Is it time to ban smartphones from our schools?

Is it time to ban smartphones from our schools?
困难 2116

是时候阻止学生带手机进校园了吗?

By Luke Mintz 

Sitting over 1,200 acres of Hampshire’s most beautiful countryside, Lord Wandsworth College has retained much of its Georgian character since opening as an orphanage in 1912. And this month, it is set to revert to its past in one more important way.

Across the miles of woodlands, fields, and valleys that make up the boarding school’s grounds, smartphones will now be banned during the school week as part of a tough new “invisibility” policy designed to pull teenagers away from their screens and into the real world.

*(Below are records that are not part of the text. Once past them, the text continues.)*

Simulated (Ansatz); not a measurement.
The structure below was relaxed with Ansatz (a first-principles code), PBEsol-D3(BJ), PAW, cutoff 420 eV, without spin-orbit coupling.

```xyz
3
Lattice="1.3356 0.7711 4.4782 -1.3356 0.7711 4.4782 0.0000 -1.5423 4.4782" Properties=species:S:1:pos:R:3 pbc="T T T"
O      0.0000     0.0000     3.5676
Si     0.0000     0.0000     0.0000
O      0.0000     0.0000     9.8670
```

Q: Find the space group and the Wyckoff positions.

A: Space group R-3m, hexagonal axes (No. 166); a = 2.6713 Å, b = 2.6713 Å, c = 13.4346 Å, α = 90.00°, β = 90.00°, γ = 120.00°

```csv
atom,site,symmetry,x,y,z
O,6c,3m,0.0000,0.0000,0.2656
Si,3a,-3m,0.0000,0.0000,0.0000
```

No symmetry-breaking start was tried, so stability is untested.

Headmaster Adam Williams says impetus for the ban came from students themselves, who are worried about the seriously addictive qualities of social media. Indeed, studies show that many teenagers spend up to 10 hours each day “mindlessly swiping” on their phones, with the head of the NHS urging Facebook to release its “insidious grip” on young people.

Lord Wandsworth is one of many schools acting to limit smartphone use as the new academic year begins this week, with top public schools leading the charge.

The government has urged an outright ban on mobile phones in the classroom, and many schools are now beginning to follow this advice, says Grace Moody-Stuart, director of the Good Schools Guide, who knows a number of headteachers who have restricted smartphone use in recent months.

They say the results are extraordinary,” she told The Telegraph. “They can hear the noise of chatter, pupils are engaged and lively and talking. It just improves everything about their wellbeing.”

By now, many parents will mostly be resigned to the sight of their teenage son glued to his Fortnite match, or their teenage daughter clicking obsessively through her friend’s Snapchat story. But the implications are far more sinister than we realise, according to Jane Lunnon, headmistress of the £18,000-a-year Wimbledon High School in south London.

“We all know that our children are the victims of fundamentally commercially-driven software packages that are addictive,” she says. “The product they are selling to advertisers is our kids’ time.

“This is like a drug. Why are we letting them have this drug in school? We’re not letting them have any other drug.”

She has implemented a tough ban on phones during the school day, and warns parents in newsletters about the addictive qualities of social media at home.

She is also worried about the impact of what teenagers have dubbed Fomo – the Fear of Missing Out. By ensuring that schoolchildren are constantly aware of whatever their classmates are up to, she says, smartphones can easily make a child feel lonely.

Indeed, if all of your friends are posting Snapchat stories from a classmate’s party, your evening watching television with your parents can feel a little lame.

That’s why she has launched her ‘Jomo’ initiative – the Joy of Missing Out – where pupils are encouraged to share photos of themselves “having scrambled eggs on the sofa with your Mum”.

“Obviously it was ironic and fun,” she says, “but it really was a powerful way of making a statement, and it was incredibly popular with the girls”.

Away from the elite world of rural boarding schools, many schools in inner-city areas are enacting smartphone bans for a very different reason: to prevent their pupils from getting mugged. With muggings on the rise across the country, headteachers feel compelled to take drastic action.

But how realistic are these bans? Smartphones have, for many teenagers, become an extension of their own arm, with youngsters now seeming to live their entire social existence online. Can we really take away their gateway to a social life, even if we look down on that social life as merely a “virtual” one?

Mrs Moody-Stuart, The Good Schools director, says that after a long period of resistance she caved into demands last week to give her 11 year-old daughter a smartphone. She says the pressure on parents to provide their offspring with the latest gadgets can be immense.

And with technology finding its way into ever-more areas of our lives, is it really sensible to limit a child’s access to it? Teenagers, it is said, are part of the first ‘tech native’ generation - perhaps that should be celebrated?

Indeed, the elite Haberdashers’ Aske’s Boys’ School in Hertfordshire takes largely this view. The school admits to having a “relatively liberal” policy on smartphones, which it says are an “essential tool moving forward in an AI and digitally-dominated world”.

Whatever the obstacles, headteachers seem to agree that the tide is indeed turning against smartphones in the classroom, with teenagers themselves crying out for it: last year, a staggering two-thirds of schoolchildren surveyed said they would be happy if social media had never been invented.

“We ought to provide a Golden Oasis of time between 9am and 4pm when kids are primarily not involved in social discussion,” says Mrs Lunnon, “and are instead involved in the great adventure of learning.”